Thoughts about Nutch
Posted by Kelvin on 10 Mar 2005 at 10:56 pm | Tagged as: Lucene / Solr / Elasticsearch / Nutch, work
I've been working on Nutch lately for a client, and its good fun feeling my way around such an ambitious project. Its still rather immature – the code is stable, and there are no major bugs, but the API isn't yet developer-friendly, in that its difficult to extend many classes without patching Nutch directly.
Its interesting to see Doug Cutting put Lucene through its paces in Nutch. It gives an indication of how Lucene can be made to do some interesting stuff. I think Nutch is the best available case study for how to power-use Lucene, and do stuff like distributed indexing and searching.
I would love to see
- the crawling part of Nutch extracted into a separate lib, and I made a request on the mailing list for it, but no response..

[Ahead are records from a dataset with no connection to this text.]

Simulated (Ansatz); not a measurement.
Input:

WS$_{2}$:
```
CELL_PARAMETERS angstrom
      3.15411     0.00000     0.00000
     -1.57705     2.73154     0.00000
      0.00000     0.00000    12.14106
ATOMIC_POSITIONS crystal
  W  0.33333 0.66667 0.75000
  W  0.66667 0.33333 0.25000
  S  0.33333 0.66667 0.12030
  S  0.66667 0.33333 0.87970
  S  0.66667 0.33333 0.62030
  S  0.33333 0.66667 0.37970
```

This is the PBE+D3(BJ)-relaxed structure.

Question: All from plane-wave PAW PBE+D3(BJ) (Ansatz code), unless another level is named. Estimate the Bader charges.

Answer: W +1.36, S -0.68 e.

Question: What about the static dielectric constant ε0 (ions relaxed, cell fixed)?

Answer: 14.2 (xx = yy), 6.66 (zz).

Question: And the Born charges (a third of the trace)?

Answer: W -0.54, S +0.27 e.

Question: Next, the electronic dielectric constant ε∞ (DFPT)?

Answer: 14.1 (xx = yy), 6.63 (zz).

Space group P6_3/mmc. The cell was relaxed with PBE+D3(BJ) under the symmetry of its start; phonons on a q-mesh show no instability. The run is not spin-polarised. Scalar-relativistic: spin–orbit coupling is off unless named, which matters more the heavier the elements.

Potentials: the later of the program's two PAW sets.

- easier-to-use console apps for manipulating the webdb
- …TBD
2 Responses to “Thoughts about Nutch”
I've been playing with Lucene in order to get a fast completely client-side query engine to run on any computer from a CDROM. Java, of course, just doesn't cut it, and without instalation of Jetty, or poorly-supported Java-Javascript communication, it is inellegant to impossible.
I am curious if anyone has attempted to read a Lucene generated index file on the client-side in Javascript? Alternatively converting an index into javascript hashtables or XML.
Otherwise, I'm going to do just that. 😉
Alex, let me know if you're interested in working on this together.. Something like this has been on my backburner for awhile! 🙂